附：TED演讲——阿兰·德波顿：温和的成功哲学（A Kinder Gentler Philosophy of Success）
阿兰·德波顿（Alain de Botton）
Part 1: Causes
To try and determine the causes of status anxiety, Alain de Botton travels to America, to see how a meritocratic society works, when everyone is supposed have equality of rights and opportunity. Drawing heavily on the 1831 work by Alexis de Toqueville, “Democracy in America” and under the assumption that “their anxieties are destined to become our anxieties”, de Botton observes that, unlike the feudal, class society of de Toqueville’s Europe, where everyone knew their place within their social milieu, in American society where class has been abolished, the slightest perception of inequality is brought all the more starkly into focus. Not only however is the distinction between rich and poor more evident - when everyone is perceived to have the equal opportunities to succeed - failure is regarded as laziness and weakness. Anyone who works hard will succeed.
Returning to the common thread that lies behind much of his work, de Botton then goes on to question whether those who succeed and achieve the riches they desire are happier in proportion to the wealth they accumulate. Evidently they are not – but the question remains why not? And if not, is there another way, as Jean-Jacques Rousseau believed, in returning to a simpler way of life, that of the “noble savage”? And where does Christianity’s promise of rewards in the afterlife fit into all this?
In the first part, de Botton chooses well in selecting America and examining a society where status anxiety is endemic, finding the root causes and putting them to a number of philosophical and social contexts. Most crucially, he chooses his interview subjects well, questioning preachers, bums, aspirational businessmen and right-wing fundamentalists, giving each of them an equal say, allowing extreme and valid viewpoints to be aired, without ever going for the cheap shot or attempting to undermine the interviewee with his own cleverness.
Part 2: Manifestations
In the second part of the programme, de Botton looks at how the inequalities shown in the previous episode lead to the anxieties that affect our everyday lives. Observing how people in low-paid jobs are treated with less respect than company executives, he notes how status determines the attention we are given, as are the clothes we wear, the house we live in and the car we drive. The outward display of such status symbols is clearly an indictor to the amount of money you have and the amount of respect you therefore feel you should consequently be accorded. Self-esteem is therefore very much dependent upon the approval and judgement of others, and failure to stand out from our peers often gives rise to feelings of anxiety and unhappiness. However, does consumption and the acquiring of designer goods and status symbols really give us the happiness we seek, or just debt and an increasing need to maintain a lifestyle constantly beyond our reach?

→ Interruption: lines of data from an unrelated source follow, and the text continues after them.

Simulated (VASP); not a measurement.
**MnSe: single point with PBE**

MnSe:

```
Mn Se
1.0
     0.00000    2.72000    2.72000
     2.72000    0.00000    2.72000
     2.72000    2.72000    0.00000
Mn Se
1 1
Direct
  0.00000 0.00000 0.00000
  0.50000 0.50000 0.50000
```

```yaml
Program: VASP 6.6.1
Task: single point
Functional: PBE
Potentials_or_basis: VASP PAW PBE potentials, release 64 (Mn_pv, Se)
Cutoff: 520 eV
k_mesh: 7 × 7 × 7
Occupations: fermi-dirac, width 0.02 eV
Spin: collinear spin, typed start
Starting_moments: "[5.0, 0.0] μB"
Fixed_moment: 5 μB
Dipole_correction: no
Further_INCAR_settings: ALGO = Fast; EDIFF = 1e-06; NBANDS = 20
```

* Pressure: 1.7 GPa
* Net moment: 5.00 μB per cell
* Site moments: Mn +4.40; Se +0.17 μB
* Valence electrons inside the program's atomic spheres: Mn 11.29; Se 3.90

Again, de Botton takes a historical outlook on the matter, referencing William James’ view on the desire for status being a search for love, not just from a partner, but from the world. He compares the custom of duelling to the modern equivalent of the celebrity lawsuit, seeking to maintain ones respectability and status in the eyes of the world. Returning to America, he compares Thomas Jefferson’s belief in the perfectibility of every person into a self-made hero and how wealth and happiness are attainable by everyone, to George Orwell’s belief in a true socialist meritocracy, where the working class are more deserving of rewards than the classes of privilege.
Part 3: Solutions
Having identified the causes and manifestations of status anxiety, de Botton goes on to ask whether these ideals of society’s attitude towards the rich and privileged can be overturned. He explains that there is a history of overturning what Karl Marx identified as “ideologies” – ideas that seem to be true and immutable, but are in fact lies. These lies, once dictated by the ruling classes and religion to maintain the status quo, are now disseminated in our modern society by the power of the press, telling us what we should buy, how we can be popular, and mercilessly pouncing on failure. He takes the case of John Ruskin, an opponent of Victorian values, who challenged the desire for the accumulation of wealth and achieved real political changes. Looking at other examples of people who live alternative lifestyles – the Bloomsbury Group, naturists, bohemians and hippies – he shows that living according to your own values and not those dictated by conventional attitudes has given us all the independence and freedoms we have today to make our own choices.
De Botton’s proposals for how we can achieve a simpler, anxiety-free life – citing Marcus Aurelius, Schopenhauer, Dutch Art and a “stimulating” meditation on Death - are perhaps a little esoteric and far removed from popular positive affirmations of self-help books, but consistent with the views expressed in The Art of Travel – it’s all a matter of attitude and putting one’s life into perspective. However, like The Art of Travel, de Botton also lightens proceedings with nice touches of humour, without ever talking down or cheapening the material. To gauge the power of the media to make people feel inadequate and society’s view of failure, for example, he visits the Daily Sport office and gets them to write headlines for famous mythological and literary social transgressors, Madame Bovary, Othello and Oedipus (“Sex With Mum Was Blinding!”). It effectively proves his point in a familiar and humorous way.